I am trying to create an end-to-end pipeline ( I am new to it … ), and trying to use dvc as well.
I have create 5 script corresponding to each phase
- 1st Feature engineering
- train-test data splite
- 2nd Feature engineering
- Model training
I could do 'dvc run bla bla bla ’ for each program file. and I could reproduce the result.
However if I would like to re-run the “WHOLE” pipeline after I have twitched something, is there any “best practice” or recommendation or guide line (e.g. use shell script to wrap up all ‘dvc run’ commands and run it ? use dvc run -d xx.data -d yy.data … -d fe1.py -d fe2.py -d main.py …, to run a very bulky command to make a dvc file ? ) ?
and. … do creating separate script for each phase a good idea to manage the pipeline ?
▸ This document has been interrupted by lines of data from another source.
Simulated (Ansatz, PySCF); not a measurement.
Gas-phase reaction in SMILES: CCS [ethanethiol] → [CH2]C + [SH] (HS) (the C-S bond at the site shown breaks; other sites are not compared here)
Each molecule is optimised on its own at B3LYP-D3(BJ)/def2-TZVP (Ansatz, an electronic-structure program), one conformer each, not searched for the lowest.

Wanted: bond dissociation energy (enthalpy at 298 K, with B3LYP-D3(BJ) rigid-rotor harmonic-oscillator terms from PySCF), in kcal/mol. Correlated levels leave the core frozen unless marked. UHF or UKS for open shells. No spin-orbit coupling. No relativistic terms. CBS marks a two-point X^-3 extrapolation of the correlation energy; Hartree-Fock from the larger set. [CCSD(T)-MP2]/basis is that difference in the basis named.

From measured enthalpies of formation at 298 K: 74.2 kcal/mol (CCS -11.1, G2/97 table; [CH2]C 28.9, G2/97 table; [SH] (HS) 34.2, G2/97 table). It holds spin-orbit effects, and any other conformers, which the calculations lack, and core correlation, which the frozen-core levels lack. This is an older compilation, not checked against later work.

Looking forward for answer ! Many thanks !
Hi @solomonleung !
So your pipeline consists of only 5 stages(i.e. 5
dvc runs), right?
dvc repro 5.dvc would look through all of the dependency stages(1.dvc … 4.dvc) and reproduce anything that has changed, effectively re-running the whole pipeline. You can also force re-running by adding a
--force flag to
dvc repro command. We also have
-P|--all-pipelines option for
dvc repro that will reproduce all pipelines present in your project. Please feel free to correct me, if I didn’t get your scenario right
Yes, it is a recommended way of organizing your pipeline, so each
dvc run has its own script to run that is corresponding to the action(e.g. preprocess, train, etc).
If I have created a “config.py” and “util.py” scripts and every phrase of my script reference to it.
- do I need to declare dependency with config.py and util.py for each dvc run ?
- If I make changes on util.py (e.g. add a new class which be used in final phase … ) would the whole pipeline re-run … ?
Looking forward to your reply
HI @kupruser ,
Thanks again :)
And got some question again …
if I accidentally run “dvc run” in a wrong place … (e.g. /data), the .dvc file will created at the path where I have run “dvc run”, what would happen if I have the dvc file to another location (e.g. / ) ? will it break the pipeline ?
My pipeline is still improving … and the output -o and dependency -d of some stages would change … ( e.g. change from .csv to .pk1 , or add new output in some stages ) , when that happen, can the dvc file be modify ? or I need to re-create the whole pipeline ? :( , or there is a way to remove some stages in pipeline ?